I agree. Building a community is tough and time consuming. I have seen sites where they dive into advertising and litter the page with adsense without thinking about what it takes to build a conversation.
Forget the advertising (if you must make a leaderboard) solve the community problem first.
PS don’t put things in the way of users.

Patrick April 8, 2009 at 9:08 am

Great post, Martin! :)

Nicole Price April 8, 2009 at 9:21 am

Thinking small and getting rid of categories not being used is among the most sensible advises I have ever seen. With initial enthusiasm, many categories crop up but they become dormant after some time. These tend to distract the attention and make navigating the forum more complex than necessary.

Viess April 9, 2009 at 8:42 am

I wonder how many users do you need to have to build community. Is it 100, 300 or 1000 unique visitors. Is it 10 /50/ or 300 rss readers.
I’d be glad to know your point of view on that.

Martin Reed - Blog Author April 10, 2009 at 1:24 pm

Viess – You can have 1,000 members but not have a community. Think in terms of the number of relationships you are able to develop and encourage, instead.

Jeremy L April 14, 2009 at 6:12 pm

Cool article, Martin. These are all great things to think about! I often try to get back to the basics and remember some of these things. I have a natural tendency to try to over complicate ( add features and forums ). It’s always good to be reminded that that isn’t necessary!
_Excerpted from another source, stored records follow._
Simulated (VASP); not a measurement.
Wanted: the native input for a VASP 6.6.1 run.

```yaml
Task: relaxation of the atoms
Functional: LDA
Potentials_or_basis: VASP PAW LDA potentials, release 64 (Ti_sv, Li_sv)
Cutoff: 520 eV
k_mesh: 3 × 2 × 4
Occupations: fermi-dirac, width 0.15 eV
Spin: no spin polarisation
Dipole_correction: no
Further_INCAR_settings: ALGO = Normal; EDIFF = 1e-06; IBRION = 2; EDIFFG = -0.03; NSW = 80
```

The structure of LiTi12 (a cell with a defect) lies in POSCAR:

John April 15, 2009 at 6:20 am

Hi Martin,

It is funny how things work out. I have just stopped visiting a forum for many of the reasons you have mentioned in your post.

Many forum owners today seem far to obsessed with their rss feed count. Just because someone subscribes does not mean they will stay following the site.

I believe in the beginning it is better to build value than readers. A good, well structured, forum will do more to build a community than high rss count ever could.

All the best

Odzyskiwanie Danych April 20, 2009 at 8:11 am

Yeah letting ther users moderate some stuff and generaly giving them more power is a great way to keep them on the site. Noone will leave knowing that they have the responsibility in the community.

Mr Woc April 20, 2009 at 2:26 pm

Hi there

Good advice and im still toying with the idea of interviewing some of my mumbers, im trying to think of a wacky way to do it mind rather than the norm !


Stella April 21, 2009 at 8:45 am

This is all very new to me. Seems that weather you are building a community on line, or getting a group of people together where you live, there has to be a main thread….and that is that they have to have something in common to drive the community, and then all of the other enhancements might be well received later. Probably because it was the suggestion of several people, and then everyone starts getting involved.

Bob Sloan April 22, 2009 at 10:11 am

Great article! some very good advice here. It is for sure important to never “overdo” your effort in getting new members fast. Things take time.

David April 24, 2009 at 9:30 am

I think people need some purpose to be there and stay together, if it’s just chatting about a particular topic I don’t think that is enough….possibly there needs to be an element of self-interest, the idea that community members gain something from being there – how you can add this factor without going down the silly road of prizes and competitions as mentioned is something I haven’t worked out…

Pete Sheridan April 29, 2009 at 1:48 am

Many really do resort to advertising which detracts from the community you’re TRYING to attract. If you don’t advertise, people are more likely to like your site. Thanks

Chris May 4, 2009 at 10:45 pm

Good point about advertising. You would think this would help but in the beginning you want quality members over quantity. A few good members will give better content and could even help recruit more memebers.

Jeremy May 15, 2009 at 11:54 am

Good tips, but I think sometimes a site redesign is important. If your website does not look appealing, it is that much tougher to attract new members and keep existing one. The ‘don’t start advertising’ tip is tough to follow as well. Everyone wants their community to grow asap. It is difficult to make a community strong if you don’t have a large enough user base.

Shawn July 2, 2009 at 10:05 am

Great points, as far as features though, I’ve found that adding features that make things easier for people has helped a lot. As long as they aren’t distracting I don’t think that it’s too bad. There are definitely additions that I would stay away from, but tasteful additions can go a long way.

Laura July 28, 2009 at 5:47 pm

Thanks for the tips. I already implement some, but other have got me thinking – hence the comment!

I’ve seen forum dynamics over the years. All the way from a fan forum, turned official forum, turned fan forum due to fighting and that then split into three forums! You could honestly write a thesis on social dynamics of internet forums!

David July 30, 2009 at 4:17 am

We have found that starting a competitive league has really helped bring our community together. There are arguements from time to time but people seem to love to get involved in things like fantasy football leagues and one of competitions.

Peter August 9, 2009 at 4:34 am

Some interesting ideas I always make sure that a Frequently Asked Questions Section is prominent which answers the most obvious questions.It get get a bit annoying answering the same Questions again and again.

Paul December 2, 2009 at 2:37 pm

All of these tips will surely make your community stronger. One thing I was surprised by was your suggestion to not hire paid posters. It seems like if your community is struggling that may give it the boost it needs.